August 3, 2004

Jonathan Wells - Limits to natural investigation

I recently watched a panel discussion including Bruce Tiffney, Michael Ruse, and Jonathan Wells. Wells is one of the four or five most well known advocates of "intelligent design" theory. In answering a question about what science is and why we should believe what it tells us, he said this,
"It seems to me that science is a search for truth. It's a subtle difference [from a previously offered definition] but I think it matters because, if I'm searching for the truth, part of the truth may be that there are things, in heaven and earth, that do not have natural explanations, and as a scientist who's seeking the truth it's up to me to acknowledge that when I confront these limits, rather than insist, as some scientists do, that we must have a natural explanation for absolutely everything."
Because of the way Wells phrases this from the perspective of a scientist, the questions that come to mind can be very pointed, e.g. how can Wells, or any scientist, know when he has reached these proposed "limits?"

Since it should be trivial for us all to acknowledge that empirical investigation can be unfinished without necessarily being bounded, incompleteness cannot qualify as an answer to this question. It is my inference, then, that for Wells to be correct there must be markers of this discontinuity that are recognizable by any scientist.

Wells never bothered to propose how these limits might manifest themselves and I suspect he could not do so if he tried. This is a proposition that is paradoxical, at best (how would nature grade into the supernatural?), and more likely cynically motivated by a desire to force conclusions upon a methodology that cannot accommodate them.
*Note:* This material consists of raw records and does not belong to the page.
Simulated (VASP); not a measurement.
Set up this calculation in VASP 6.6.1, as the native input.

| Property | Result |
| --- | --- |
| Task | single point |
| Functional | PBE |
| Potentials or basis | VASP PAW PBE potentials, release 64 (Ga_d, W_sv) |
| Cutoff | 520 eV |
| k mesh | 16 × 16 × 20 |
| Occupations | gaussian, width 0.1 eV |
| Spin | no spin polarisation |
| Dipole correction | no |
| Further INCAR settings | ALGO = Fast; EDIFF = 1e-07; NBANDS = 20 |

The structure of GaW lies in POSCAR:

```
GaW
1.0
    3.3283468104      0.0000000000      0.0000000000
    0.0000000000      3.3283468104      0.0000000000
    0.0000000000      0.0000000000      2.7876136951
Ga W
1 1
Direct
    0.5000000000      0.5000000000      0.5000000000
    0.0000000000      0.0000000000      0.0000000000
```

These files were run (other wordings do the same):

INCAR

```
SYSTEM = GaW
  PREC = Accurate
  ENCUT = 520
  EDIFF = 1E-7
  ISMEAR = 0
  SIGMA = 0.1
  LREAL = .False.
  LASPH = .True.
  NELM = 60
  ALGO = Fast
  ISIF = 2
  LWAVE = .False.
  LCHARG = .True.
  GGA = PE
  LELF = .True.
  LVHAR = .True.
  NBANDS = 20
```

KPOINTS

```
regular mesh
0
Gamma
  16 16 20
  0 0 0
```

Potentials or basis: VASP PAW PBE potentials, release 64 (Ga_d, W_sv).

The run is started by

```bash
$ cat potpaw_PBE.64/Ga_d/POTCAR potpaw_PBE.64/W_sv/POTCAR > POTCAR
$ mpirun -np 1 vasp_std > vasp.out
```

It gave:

This basal logical flaw is shared by most of the prominent ID theorists and it is something I have yet to hear one of them address in detail. Surely scientists such as Wells and Michael Behe, and multi-degreed academicians like William Dembski can appreciate the need for a precise exposition of the mechanics by which scientific methodology would proceed after alteration to include non-natural agency.

It is not hard to imagine limits to scientific investigation. But what comes to mind are restrictions that might be the result of a fragile, short-lived species trying to understand an unimaginably vast universe.

What is hard to imagine is that these barriers would manifest themselves as luminous, preternatural traffic signs boldly proclaiming, "Thou shalt go no further."